Nearly three decades ago, the international community left Bosnia to bleed out. Under the eyes of the western powers, who might have intervened early on and deflected an all-out humanitarian catastrophe and a genocide, the country underwent nearly four years of conflict.

All wars are cruel, but the Bosnian war was a template for misery. The capital, Sarajevo, once the site of the 1984 winter Olympics and a symbol of multicultural, multi-faith communities, was subjected to a medieval siege. Its inhabitants – intellectual, cosmopolitan Europeans who enjoyed cafe society, classical music and poetry – were starved, bombed, sniped and deprived of any contact with the outside world. Hundreds of thousands of people died, many of them children.

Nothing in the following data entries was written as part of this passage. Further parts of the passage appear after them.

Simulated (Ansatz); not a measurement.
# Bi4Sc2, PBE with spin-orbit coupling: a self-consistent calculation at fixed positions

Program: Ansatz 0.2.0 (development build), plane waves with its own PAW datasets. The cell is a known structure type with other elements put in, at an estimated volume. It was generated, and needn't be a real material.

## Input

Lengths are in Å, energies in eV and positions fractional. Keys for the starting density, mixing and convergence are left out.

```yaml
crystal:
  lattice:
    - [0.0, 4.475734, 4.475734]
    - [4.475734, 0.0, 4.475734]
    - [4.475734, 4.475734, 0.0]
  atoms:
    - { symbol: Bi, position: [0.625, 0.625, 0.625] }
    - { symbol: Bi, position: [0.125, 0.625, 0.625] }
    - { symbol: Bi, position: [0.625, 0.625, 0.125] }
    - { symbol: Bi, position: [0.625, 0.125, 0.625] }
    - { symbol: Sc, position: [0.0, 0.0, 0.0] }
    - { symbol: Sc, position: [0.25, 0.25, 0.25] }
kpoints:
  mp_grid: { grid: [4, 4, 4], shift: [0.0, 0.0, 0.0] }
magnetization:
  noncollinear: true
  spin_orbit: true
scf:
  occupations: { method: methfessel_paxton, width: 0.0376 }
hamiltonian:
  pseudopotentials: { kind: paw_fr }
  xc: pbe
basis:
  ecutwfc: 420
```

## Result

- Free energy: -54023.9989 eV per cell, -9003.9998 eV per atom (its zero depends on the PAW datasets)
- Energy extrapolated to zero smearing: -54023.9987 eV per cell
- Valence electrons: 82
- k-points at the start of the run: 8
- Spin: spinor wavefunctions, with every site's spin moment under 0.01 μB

The war concluded after a genocide in the town of Srebrenica, which could have been prevented had irresponsible diplomacy and inertia not prevailed. In July 1995, nearly 8,000 Muslim men and boys were separated from the women under the eyes of UN peacekeepers who stood by and failed to defend them. They were loaded onto trucks, not knowing they were being sent to death, and then hunted down in forests or gunned down en masse in factories. Some of their bodies have never been recovered.

Finally, in the wake of that tremendous sorrow, then US president Bill Clinton ordered air strikes and American diplomats arm-wrestled former the warring parties to a shaky peace agreement, the Dayton Accords. It was a cynical move on Mr Clinton's part: he waited until the last possible moment to intervene, strategically deflecting attention from his own domestic political turmoil.

The Dayton Accords were never meant to last decades. They were insufficient, and in many ways, rewarded the perpetrators of that war, which included the Bosnian Serbs and their masters in Belgrade: then Serbian president Slobodan Milosevic and his cronies. There were few provisions for constructive transitional justice, and that meant most of the victims – of concentration camps, rape camps, or ethnically cleansed villages – never saw justice.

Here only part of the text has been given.